Nadin Reschke
bangaloREsident@1 Shanthi Road

Nadin Reschke © Victoria Tomaschko Nadin Reschke (*1975, Bernburg an der Saale) studied Fine Art at the University of Wales and at the HfBK in Dresden, where she was a master student of Ulrike Grossarth. In 2008 she completed the Goldrausch postgraduate programme. In 2009 she received a working grant and in 2013 a project grant from the Berlin Senate as well as a travel scholarship from ifa / Institut für Auslandskontakte in 2018.

As an artist, Nadin works in different social contexts. Central to her work is creating and facilitating processes and situations of communication. Her way of working is based on direct exchange with people and often results in multiple authorships. She lives and works in Berlin but many of her works are created in transcultural contexts. The topics of her often long-term projects are inclusion/exclusion, attributions of identity, migration and mobility.

In her artistic practice, Nadin makes frequent use of fabric as a versatile and changeable sculptural material. She uses it to render identities, collective histories and individual experiences visible. The fabric serves both as a base and as a means of artistic expression. This was evident as early as her project "so far so good" (2004/05), for which the artist travelled the Silk Road with a tent made of white, almost transparent parachute silk, which she had designed herself and made to fit her own measurements.

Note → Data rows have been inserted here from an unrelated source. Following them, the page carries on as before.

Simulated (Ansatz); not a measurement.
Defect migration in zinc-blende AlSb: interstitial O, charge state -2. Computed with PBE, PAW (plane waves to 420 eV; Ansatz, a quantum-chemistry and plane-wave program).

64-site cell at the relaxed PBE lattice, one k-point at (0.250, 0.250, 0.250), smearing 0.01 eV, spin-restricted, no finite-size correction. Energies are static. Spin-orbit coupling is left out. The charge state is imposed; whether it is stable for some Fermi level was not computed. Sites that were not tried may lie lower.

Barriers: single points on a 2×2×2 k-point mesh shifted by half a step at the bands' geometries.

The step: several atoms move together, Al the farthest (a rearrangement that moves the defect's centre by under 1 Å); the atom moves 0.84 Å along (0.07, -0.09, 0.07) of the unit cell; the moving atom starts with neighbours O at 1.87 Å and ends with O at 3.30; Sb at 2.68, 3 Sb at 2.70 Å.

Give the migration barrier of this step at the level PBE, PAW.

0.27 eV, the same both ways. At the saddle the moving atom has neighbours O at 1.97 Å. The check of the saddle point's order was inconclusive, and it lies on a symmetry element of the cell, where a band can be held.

On her two-year journey, she passed through fourteen countries including Iran, Pakistan and India. She offered local residents along the route the chance to use the tent temporarily for joint actions and to embroider images and texts to its walls. These images and texts could then be read by others as bordercrossing artistic and personal messages, and they entered into dialogue with other writings on the tent walls.

During the bangaloREsidency, Nadin Reschke wants to meet and collaborate with fellow artists and Bangaloreans from all kinds of different backgrounds to create a series of site-related interventions in the urban everyday. She will get to know the city of Bangalore through its textiles and create a temporary urban archive through the use of participatory mapping activities in 1 Shanthi Road.